In one you paid for the product, in other you didn't.

I'd think that's a pretty substantial difference?

3 comments

His point is highlighting that even if you pay for it you don’t actually own the game. In this weird market you only own the game if you pirate it.

Ip laws are the worst and terrible for the market. Especially the media companies that just recharge you for for the same content just to watch it on a different medium.

> In this weird market you only own the game if you pirate it.

That's a really good way of putting it, I'm gonna steal that (irony unintended). It's totally true - when you purchase software or services it's conditional. You have some voucher that can be redeemed at the discretion of the provider, and there are always many ways (EULA violation, company goes away) that the voucher can be negated.

But when you steal something you aren't beholden to anyone. You actually "own" that piece of software in a way more concrete way. Yes, someone could pursue legal charges and force you to remove it, but it's a totally separate system vs the built-in contract between customer/ service.

>>His point is highlighting that even if you pay for it you don’t actually own the game

In the EU at least, you absolutely own the copy and are free to do with it as you please though, including making more copies for your own safekeeping. There are other comments in this thread pointing out that even in US with its crazy laws you also have this right, although I cannot comment on that personally.

The two scenarios I'm comparing (and finding not much difference between) are:

> You "buy" the game from Stadia, it's taken from you, so now you pirate the game.

> You "buy" the game from Steam, it's taken from you, so now you download the pirate's crack to the game.

In either case, the original developer received compensation so I don't think you should feel any moral obligations to anybody. Morally they're equivalent, the only real difference is whether you have the gamefiles already downloaded or not. In both cases you need to dip into the shadier side of the net to get the game you "bought" to run.

Yeah I think I can agree with that. The two scenarios you posted are equal in my mind. I was thinking more about a scenario where you bought a game from steam, then used a pirate crack to play it, vs a scenario where you didn't buy a game, just pirated it. Those two aren't the same - obviously.
But the product you're using isn't the one you bought.
They're completely fungible, and the "damage" to the manufacturer, even a potentially contrived "piracy is theft" argument doesn't hold up. You already bought the game, the developer got paid as much as they would have if the service stayed up. Just because the service provider shuts down doesn't change those facts.
That's like saying that if you're watching a blu ray rip of your own purchased disc, it isn't the same product you bought. Technically correct, but it's completely legal to rip your own discs(at least in the EU, can't comment on other countries).
I'm not even thinking about legality.

My issue with "just download a crack" is that I have to spend time hunting down the crack, and I can't be sure the crack won't include malware, or won't introduce bugs which only appear later in the game. The last of these has happened to me on multiple occasions. A cracked game is no longer the product I bought.

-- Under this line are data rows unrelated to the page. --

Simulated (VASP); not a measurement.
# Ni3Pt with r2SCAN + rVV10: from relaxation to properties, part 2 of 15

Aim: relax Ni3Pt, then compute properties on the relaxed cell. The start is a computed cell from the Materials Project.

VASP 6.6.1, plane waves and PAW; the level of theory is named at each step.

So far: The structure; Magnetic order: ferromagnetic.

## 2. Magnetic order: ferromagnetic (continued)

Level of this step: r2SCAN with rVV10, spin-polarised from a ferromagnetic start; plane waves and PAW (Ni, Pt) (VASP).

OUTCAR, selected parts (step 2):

By contrast, when I buy a game on GOG, I get a product that is DRM Free and will work forever—and because it's the product I actually purchased, I receive some minimal level of assurance from the retailer.

I would feel somewhat differently if there was a single "universal" crack that worked on all Steam games, or even which worked on 95% of Steam games and failed in a predictable way on the remaining 5%. This is the case for iTunes TV Shows, and so I have no problem paying for those, because I can run them through some software and I know the DRM will get stripped correctly every time with no quality loss. I'm not aware of any such software for Steam games.

You are correct of course. My point is that if Steam would disappear, a technological solution would appear to play your games. Just like even once every single PS1 on the planet turns into dust, we can still play PS1 games by other means. With stadia, this will never happen because you can't get a copy of a Stadia game I'm the first place.
I just question how much that matters in practice. In both cases, you can theoretically replace the game you bought with a pirated copy.

All PS1 games have been archived, yes, because the method of ripping a PS1 game is consistent across every title, and the total number of games released was relatively small. That's not the case with PC games today, and I think it's virtually inevitable that a lot of indie games released exclusively on Steam will eventually be lost to time. As will many of the indie games released without DRM on itch.io—but at least any game you downloaded from itch.io will be playable forever.

You can argue cloud gaming is even worse. Maybe so, but at least it provides a lot of extra utility, since you can play on low-end devices. Steam provides automatic updates, that's kind of nice I guess, but not in the same class as running Assassin's Creed on your phone†. (Even then, I personally wouldn't pay full price for a game I can only run on someone else's servers, but I understand why someone else might.)

I don't like Steam.

† In theory. I've always found cloud gaming has too much latency for me. But in theory, if it worked perfectly—which perhaps it never will—the promise is nuts.

You seem to be saying (and be certain of) that in the EU, were Steam to be discontinued, it'd be completely legal for you to download a crack to bypass the DRM for the game you were previously licensed to play through Valve's platform. Is this established as a matter of law? Could you share any links on the topic?

If it wouldn't be legal, then downloading the crack to the game you paid to play through Steam but can't anymore would presumably be just as illegal as pirating the whole game to begin with. Did you really purchase the game or just an indefinite (but not necessarily eternal) license to play it?